Skip to main content

Streaming, Blocking and Stratification

Many DFIR operators (e.g. map, filter and join) work in a streaming fashion. Streaming operators process data as it arrives, generating outputs in the midst of processing inputs. If you restrict yourself to operators that work in this streaming fashion, then your transducer may start sending data across the network mid-tick, even while it is still consuming the data in the input batch.

But some operators are blocking, and must wait for all their input data to arrive before they can produce any output data. For example, a sort operator must wait for all its input data to arrive before it can produce a single output value. After all, the lowest value may be the last to arrive!

Examples of Blocking Operators

The discussion above should raise questions in your mind. What do we mean by "all the input data" in a long-running service? We don't want to wait until the end of time—this is one reason we break time up into discrete "ticks" at each transducer. So when we say that a blocking operator waits for "all the input data", we mean "all the input data in the current tick".

Consider the simple statement below, which receives data from a network source each tick, sorts that tick's worth of data, and prints it to stdout:

source_stream(inbound) -> sort() -> for_each(|x| println!("{:?}", x));

The runtime determines arbitrarily what batch of data is taken from the channel and fed into the source_stream_serde operator for this tick. The sort operator will need to know that the source_stream_serde operator has no more data to send this tick, so that it can sort the data that got buffered and then send the sorted data to the for_each operator, which prints it to stdout. To do this, the runtime provides a mechanism for the source_stream_serde operator to buffer its output and notify the sort operator that it has no more data to send. This is called a handoff.

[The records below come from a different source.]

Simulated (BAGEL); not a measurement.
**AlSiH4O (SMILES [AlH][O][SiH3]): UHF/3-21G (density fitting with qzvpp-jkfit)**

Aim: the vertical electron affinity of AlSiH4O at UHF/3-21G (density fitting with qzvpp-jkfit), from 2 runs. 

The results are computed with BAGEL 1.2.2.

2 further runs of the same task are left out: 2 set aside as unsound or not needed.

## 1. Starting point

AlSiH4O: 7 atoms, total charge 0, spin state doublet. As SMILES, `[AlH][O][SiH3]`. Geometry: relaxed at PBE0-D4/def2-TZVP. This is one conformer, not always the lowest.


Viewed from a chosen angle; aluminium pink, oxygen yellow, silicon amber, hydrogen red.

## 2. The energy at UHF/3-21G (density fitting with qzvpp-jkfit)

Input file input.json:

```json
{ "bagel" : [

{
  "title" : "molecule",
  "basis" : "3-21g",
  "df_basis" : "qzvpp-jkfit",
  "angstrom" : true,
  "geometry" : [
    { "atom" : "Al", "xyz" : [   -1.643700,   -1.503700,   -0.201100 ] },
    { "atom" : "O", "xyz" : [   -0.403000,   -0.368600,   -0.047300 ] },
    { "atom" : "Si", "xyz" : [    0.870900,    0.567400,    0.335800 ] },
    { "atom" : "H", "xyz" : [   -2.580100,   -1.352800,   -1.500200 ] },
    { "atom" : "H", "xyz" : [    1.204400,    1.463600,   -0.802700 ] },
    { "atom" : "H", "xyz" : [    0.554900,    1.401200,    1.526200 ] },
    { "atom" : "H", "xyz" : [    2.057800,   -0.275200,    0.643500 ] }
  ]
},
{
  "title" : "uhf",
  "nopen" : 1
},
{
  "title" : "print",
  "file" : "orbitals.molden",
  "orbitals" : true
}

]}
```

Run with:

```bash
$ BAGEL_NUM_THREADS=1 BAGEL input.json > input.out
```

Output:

You can see the mermaid graph for the statement above just below this paragraph. Notice the two outer rectangles and the handoff between them. Each rectangle is a subflow that is assigned a stratum number. ("Stratum" is latin for "layer"; the plural of "stratum" is "strata".)

At compile time, the DFIR spec is stratified: partitioned into subflows, where each subflow is assigned a stratum number. Subsequently at runtime, each tick executes the strata one-by-one in ascending order of stratum number. In the example above, the source_stream operator is in stratum 0, and the sort and for_each operators are in stratum 1. The runtime executes the source_stream operator first, buffering output in the Handoff. The sort operator will not receive any data until the source_stream operator has finished executing. When stratum 0 is complete, the subflow in stratum 1 is scheduled and executes the sort and for_each operators to complete the tick.

Let's look back at the difference operator as used in the Graph Unreachability example.

The difference operators is one with inputs of two different types. It is supposed to output all the items from its pos input that do not appear in its neg input. To achieve that, the neg input must be blocking, but the pos input can stream. Blocking on the neg input ensures that if the operator streams an output from the pos input, it will never need to retract that output.

Given these examples, we can refine our diagram of the DFIR transducer loop to account for stratified execution within each tick:

Technical Details

The concept of stratification is taken directly from stratified negation in the Datalog language. DFIR identifies a stratum boundary at any blocking input to an operator, where classical Datalog only stratifies its negation operator.

The DFIR compiler performs stratification via static analysis of the DFIR spec. The analysis is based on the following rules:

  • A Handoff is interposed in front of any blocking input to an operator (as documented in the operator definitions).
  • The flow is partitioned at the Handoffs into subflows called "strata".
  • The resulting graph of strata and Handoffs is tested to ensure that it's acyclic. (Cycles through blocking operators are forbidden as they not have well-defined behavior—note that the blocking operators in a cycle would deadlock waiting for each other.)

Given the acyclicity test, any legal DFIR program consists of a directed acyclic graph (DAG) of strata and handoffs. The strata are numbered in ascending order by assigning stratum number 0 to the "leaves" of the DAG (strata with no upstream operators), and then ensuring that each stratum is assigned a number that is one larger than any of its upstream strata.

As a DFIR operator executes, it is running on a particular transducer, in a particular tick, in a particular stratum.

Determining whether an operator should block: Monotonicity

Why are some inputs to operators streaming, and others blocking? Intuitively, the blocking operators must hold off on emitting outputs early because they may receive another input that would change their output. For example, a difference operator on integers cannot emit the number 4 from its pos input if it may subsequently receive a 4 within the same tick on the neg input. More generally, it cannot output anything until it has received all the neg input data.

By contrast, streaming operators like filter have the property that they can always emit an output, regardless of what other data they will receive later in the tick.

Mathematically, we can think of a dataflow operator as a function f(in) → out from one batch of data to another. We call a function monotone if its output is a growing function of its input. That is, f is classified as a monotone function if f(B) ⊆ f(C) whenever B ⊆ C.

By contrast, consider the output of a blocking operator like difference. The output of difference is a function of both its inputs, but it is non-monotone with respect to its neg input. That is, it is not the case that (A — B) ⊆ (A — C) whenever B ⊆ C.

DFIR is designed to use the monotonicity property to determine whether an operator should block. If an operator is monotone with respect to an input, that input is streaming. If an operator is non-monotone, it is blocking.

Monotonicity turns out to be particularly important for distributed systems. In particular, if all your transducers are fully monotone across ticks, then they can run in parallel without any coordination—they will always stream correct prefixes of the final outputs, and eventually will deliver the complete output. This is the positive direction of the CALM Theorem.

In future versions of DFIR, the type system will represent monotonicity explicitly and reason about it automatically.